Physical exclusion and indifference of the faculty towards the plight of marginisalised students is pushing many to suicide, and despite measures being in place, administrations are doing little to address the issues.
A view of the JNU campus. Credit: PTI
On March 13, 27-year-old Dalit student Muthukrishnan Jeevanantham
took his own life in a friend’s room at the Jawaharlal Nehru University (JNU) campus in New Delhi, much in the same way his friend and Dalit scholar, Rohith Vemula,
had done in January 2016.
Rajini Krish, as his friends knew him,
had documented on Facebook the stories of his struggle as a student facing discrimination. Just a few days before his death, in his last public post, he wrote: “There is no Equality in M.phil/phd Admission, there is no equality in viva–voce, there is only denial of equality…”

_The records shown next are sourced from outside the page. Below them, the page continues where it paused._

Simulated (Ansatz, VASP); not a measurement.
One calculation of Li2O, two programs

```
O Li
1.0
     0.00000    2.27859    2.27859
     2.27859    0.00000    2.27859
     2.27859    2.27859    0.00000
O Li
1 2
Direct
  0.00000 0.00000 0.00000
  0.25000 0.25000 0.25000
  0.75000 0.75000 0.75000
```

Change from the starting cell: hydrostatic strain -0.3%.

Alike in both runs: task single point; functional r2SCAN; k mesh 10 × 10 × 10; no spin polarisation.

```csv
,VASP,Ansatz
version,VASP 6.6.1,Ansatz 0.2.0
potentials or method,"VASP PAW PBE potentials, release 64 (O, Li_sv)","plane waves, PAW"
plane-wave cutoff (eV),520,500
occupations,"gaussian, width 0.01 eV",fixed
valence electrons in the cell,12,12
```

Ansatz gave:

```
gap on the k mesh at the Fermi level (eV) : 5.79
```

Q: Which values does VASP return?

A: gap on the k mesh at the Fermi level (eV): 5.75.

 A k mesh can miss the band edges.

The prevalence of caste-based discrimination in Indian universities has been an open secret for decades. While some Dalit student suicides have been more widely reported in recent years, away from the headlines, direct and indirect systemic discrimination continues to suffocate the lives and thwart the education of Dalit students across the country. Information obtained through Right to Information applications reveals that many universities are yet to implement recommendations made by the University Grants Commission (UGC) to address caste-based discrimination.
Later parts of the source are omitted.